Practice Tip #1- Complete (1) Teacher Stress Scenario Worksheets per week

In order for you to transform and USE your stress to be more self-aware and change your hardwired habits of reacting to stress, you must NOTICE and REFLECT on how you feel and think about your stress. 

*This worksheet will be emailed to you. It is recommended that you do (2) of these per week. Basic steps for this practice:

  1. Notice a moment in your teaching when you feel stressed. Take a mental note of that event at that time. No need to stop what you are doing to do this worksheet. You have to allow the stressful event to work its way through you. 

  2. Later in the day, take like 5-10 minutes to reflect on the even with the processing questions in this handout:


Practice Tip #2- BODY AWARENESS Meditations

You simply must condition your body to take deep breaths when you feel stress in the body. The way you condition the body to recover and ground itself when in the middle of a stressful event is to keep training the mind/ body connection! The MORE you are in tune with your body, the better able you will be able to regulate and purposefully process your stress so that it doesn’t lead to burnout.

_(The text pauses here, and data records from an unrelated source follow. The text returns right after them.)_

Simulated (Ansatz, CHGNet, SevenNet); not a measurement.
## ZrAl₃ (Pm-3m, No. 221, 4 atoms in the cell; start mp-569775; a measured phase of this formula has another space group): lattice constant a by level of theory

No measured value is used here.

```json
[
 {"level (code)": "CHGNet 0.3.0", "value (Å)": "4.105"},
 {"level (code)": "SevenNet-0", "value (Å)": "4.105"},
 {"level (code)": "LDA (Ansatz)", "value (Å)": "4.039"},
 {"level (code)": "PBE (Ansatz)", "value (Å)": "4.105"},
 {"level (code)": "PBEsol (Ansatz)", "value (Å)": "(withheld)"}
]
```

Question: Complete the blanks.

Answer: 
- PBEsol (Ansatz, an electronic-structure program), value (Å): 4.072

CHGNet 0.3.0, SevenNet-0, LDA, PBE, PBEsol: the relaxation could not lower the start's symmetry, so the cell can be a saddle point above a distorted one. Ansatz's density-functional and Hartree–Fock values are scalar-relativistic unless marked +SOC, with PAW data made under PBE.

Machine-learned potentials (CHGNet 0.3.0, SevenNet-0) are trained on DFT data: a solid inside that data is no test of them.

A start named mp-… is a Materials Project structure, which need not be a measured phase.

What you are literally training your mind and body to do in the middle of a stressful event is calm itself instinctively. If you keep INTENTIONALLY training yourself to breathe and connect with the body, and we use formal meditations like the ones below as powerful training outside of stress events, when you get triggered by stress, your BODY will instinctively take over and breathe for you. Here are 2 simple BODY AWARENESS training pointers:


  • Intentionally notice your breath and connect with it when you feel stress rising while teaching. When you feel the stress or the trigger take hold, silently say to yourself, “This is stressful. I am noticing a reaction in my body,” and then take a LONG, DEEP BREATH. You are hardwiring something very powerful here.


  • You do this by intentionally setting aside 5-15 minute (daily if you can) 3x per week to connect with  your body. It is always communicating with you. Any guided body scan will do! If you have a favorite on your Calm or Breathe App, use that.